Junk Bonds Sold to Investors to Fund Junk Content

Netflix announced Monday it is planning a $2 billion bond offering.

Thank you, Motley Fool.

For those of you who slept through high school economics, what this means is Netflix will basically water down some bonds labeled “junk” by investors already, and then turn around and offer them for sale on the stock market to already over-leveraged investors hoping for a higher yield in the future.

The reason why companies do this is because, and I quote:

Junk bonds represent bonds issued by companies that are struggling financially and have a high risk of defaulting or not paying their interest payments or repaying the principal to investors.

Ain’t taking risks with other people’s money grand!

Investors Don’t Care If the Content Sucks. Make Money!!!

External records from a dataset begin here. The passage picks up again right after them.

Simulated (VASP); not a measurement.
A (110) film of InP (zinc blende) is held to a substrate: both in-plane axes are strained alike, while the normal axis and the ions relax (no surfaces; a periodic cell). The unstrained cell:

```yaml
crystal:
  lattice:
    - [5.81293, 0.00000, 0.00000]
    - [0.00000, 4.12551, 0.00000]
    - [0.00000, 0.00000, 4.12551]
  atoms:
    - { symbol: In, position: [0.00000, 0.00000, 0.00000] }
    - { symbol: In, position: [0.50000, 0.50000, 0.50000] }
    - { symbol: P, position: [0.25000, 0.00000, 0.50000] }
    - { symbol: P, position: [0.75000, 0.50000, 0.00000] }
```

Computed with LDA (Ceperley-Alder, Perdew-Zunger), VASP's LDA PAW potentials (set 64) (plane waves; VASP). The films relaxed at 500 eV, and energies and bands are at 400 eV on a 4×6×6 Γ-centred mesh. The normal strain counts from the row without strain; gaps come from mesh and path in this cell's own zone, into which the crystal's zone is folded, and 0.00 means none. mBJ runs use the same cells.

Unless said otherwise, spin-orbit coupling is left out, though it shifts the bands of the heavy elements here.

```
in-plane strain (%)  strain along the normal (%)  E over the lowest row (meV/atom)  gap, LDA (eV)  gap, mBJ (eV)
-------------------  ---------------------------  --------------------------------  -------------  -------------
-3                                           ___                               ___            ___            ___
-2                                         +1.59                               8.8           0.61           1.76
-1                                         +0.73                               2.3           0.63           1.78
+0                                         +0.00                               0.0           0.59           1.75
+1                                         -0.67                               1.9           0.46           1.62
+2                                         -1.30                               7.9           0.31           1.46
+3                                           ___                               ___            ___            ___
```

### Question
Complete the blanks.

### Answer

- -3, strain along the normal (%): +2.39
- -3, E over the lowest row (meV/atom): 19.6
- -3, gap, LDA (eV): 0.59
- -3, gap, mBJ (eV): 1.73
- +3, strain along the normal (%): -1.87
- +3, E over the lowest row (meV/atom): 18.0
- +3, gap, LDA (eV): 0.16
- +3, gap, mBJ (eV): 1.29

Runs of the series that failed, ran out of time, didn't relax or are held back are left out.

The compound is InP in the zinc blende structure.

Netflix is issuing the junk bonds, all $2 billion dollars of them, in order to fund content acquisition, production and development, and potential acquisitions, among other reasons.

See that droop down there, Goblin? That’s the reason for the junk bond issuance.

Junk bonds typically have a higher rate of return — again, for those of you who failed economics — because the opportunity for defaulting on the debt and going broke is higher, and because the opportunity for yield–that is return on investment–is higher as well.

And, with the way that competitors have been getting in the streaming content delivery pool, it appears that the rich sheep who are Netflix’s investors weren’t calmed by Reed Hastings’s comments last week, which we covered here.

“What happens when you can’t borrow another dime, or sell another box of Coppola toilet wine out the back? You torch the place.”

And, I quote from the investor trades:

Just last week, Netflix acknowledged that the coming slew of competition may hurt new-subscriber growth. The company said it expects that subscriber growth will decline year-over-year in the usually strong fourth quarter and for the entire year, even with a strong slate of new shows.

“The launch of these new services will be noisy,” Netflix executives said in their quarterly letter to shareholders. “There may be some modest headwind to our near-term growth, and we have tried to factor that into our guidance.”


Ok, Hastings. Put on a happy face.

It remains to be seen if Netflix will default next quarter, or if they will stumble along as a “zombie” business at $50.00 per share.